Imports

import axle.data.FederalistPapers._

The Federalist articles:

articles.size
// res0: Int = 86

Construct a Corpus object to assist with content analysis

import axle.nlp._
// import axle.nlp._

import axle.nlp.language.English
// import axle.nlp.language.English

val corpus = Corpus(articles.map(_.text), English)
// corpus: axle.nlp.Corpus =
// Corpus(List(
// 
// To the People of the State of New York:
// 
// AFTER an unequivocal experience of the inefficacy of the
// subsisting federal government, you are called upon to deliberate on
// a new Constitution for the United States of America. The subject
// speaks its own importance; comprehending in its consequences
// nothing less than the existence of the UNION, the safety and welfare
// of the parts of which it is composed, the fate of an empire in many
// respects the most interesting in the world. It has been frequently
// remarked that it seems to have been reserved to the people of this
// country, by their conduct and example, to decide the important
// question, whether societies of men are really capable or not of
// establishing good government from reflection and choice, or whether...
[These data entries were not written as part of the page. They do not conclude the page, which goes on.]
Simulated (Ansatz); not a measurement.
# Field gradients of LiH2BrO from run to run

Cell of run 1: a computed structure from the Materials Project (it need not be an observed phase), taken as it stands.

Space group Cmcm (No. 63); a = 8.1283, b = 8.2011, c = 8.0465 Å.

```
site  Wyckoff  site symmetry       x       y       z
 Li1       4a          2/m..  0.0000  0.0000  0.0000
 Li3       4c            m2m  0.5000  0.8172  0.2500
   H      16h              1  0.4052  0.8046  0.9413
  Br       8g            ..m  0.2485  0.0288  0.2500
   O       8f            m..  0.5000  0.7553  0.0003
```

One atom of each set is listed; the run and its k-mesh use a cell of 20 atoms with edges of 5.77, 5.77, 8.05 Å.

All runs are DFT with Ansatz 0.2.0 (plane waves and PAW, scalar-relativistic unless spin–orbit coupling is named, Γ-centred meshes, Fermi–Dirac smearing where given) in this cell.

Define a feature extractor using top words and bigrams.

val frequentWords = corpus.wordsMoreFrequentThan(100)
// frequentWords: List[String] = List(the, of, to, and, in, a, be, that, it, is, which, by, as, this, would, have, will, for, or, not, their, with, from, are, on, they, an, states, government, may, been, state, all, but, its, other, people, power, has, no, more, at, if, than, any, them, one, those, there, can, we, constitution, these, must, who, such, so, most, upon, i, his, should, union, every, same, national, was, against, new, might, federal, under, our, were, into, only, great, authority, had, public, ought, some, executive, shall, general, powers, between, time, men, each, united, could, what, less, number, part, members, first, body, us, particular, two, he, different, without, legislative, laws, necessary, very, well, either, representatives, made, legislature, own, subject, senate...

val topBigrams = corpus.topKBigrams(200)
// topBigrams: List[(String, String)] = List((of,the), (to,the), (in,the), (to,be), (that,the), (it,is), (by,the), (of,a), (the,people), (on,the), (would,be), (will,be), (for,the), (from,the), (the,state), (may,be), (have,been), (and,the), (the,same), (in,a), (with,the), (the,union), (has,been), (of,their), (the,states), (of,this), (the,constitution), (as,the), (the,federal), (the,government), (power,of), (the,national), (the,most), (the,other), (which,the), (all,the), (the,united), (to,a), (united,states), (the,executive), (it,will), (the,public), (is,to), (ought,to), (in,this), (the,power), (and,to), (must,be), (be,the), (it,may), (people,of), (against,the), (it,would), (is,the), (the,convention), (upon,the), (the,latter), (of,its), (to,have), (of,them), (is,a), (part,of), (that,it), (th...

val numDimensions = frequentWords.size + topBigrams.size
// numDimensions: Int = 403

def featureExtractor(fp: Article): List[Double] = {
  import axle.enrichGenSeq
  import spire.implicits.LongAlgebra

  val tokens = English.tokenize(fp.text.toLowerCase)
  val wordCounts = tokens.tally[Long]
  val bigramCounts =  bigrams(tokens).tally[Long]
  val wordFeatures = frequentWords.map(wordCounts(_) + 0.1)
  val bigramFeatures = topBigrams.map(bigramCounts(_) + 0.1)
  wordFeatures ++ bigramFeatures
}
// featureExtractor: (fp: axle.data.FederalistPapers.Article)List[Double]

Place a MetricSpace implicitly in scope that defines the space in which to measure similarity of Articles.

import spire.implicits._
import spire.algebra._
import axle.ml.distance._
import axle.ml.distance.Euclidean
import org.jblas.DoubleMatrix
import axle.jblas.linearAlgebraDoubleMatrix

implicit val space = {
  import spire.implicits.IntAlgebra
  import spire.implicits.DoubleAlgebra
  implicit val inner = axle.jblas.rowVectorInnerProductSpace[Int, Int, Double](numDimensions)
  Euclidean[DoubleMatrix, Double]
}

Create 4 clusters using k-Means

import axle.ml.KMeans
import axle.ml.PCAFeatureNormalizer
import spire.implicits.DoubleAlgebra
val normalizer = (PCAFeatureNormalizer[DoubleMatrix] _).curried.apply(0.98)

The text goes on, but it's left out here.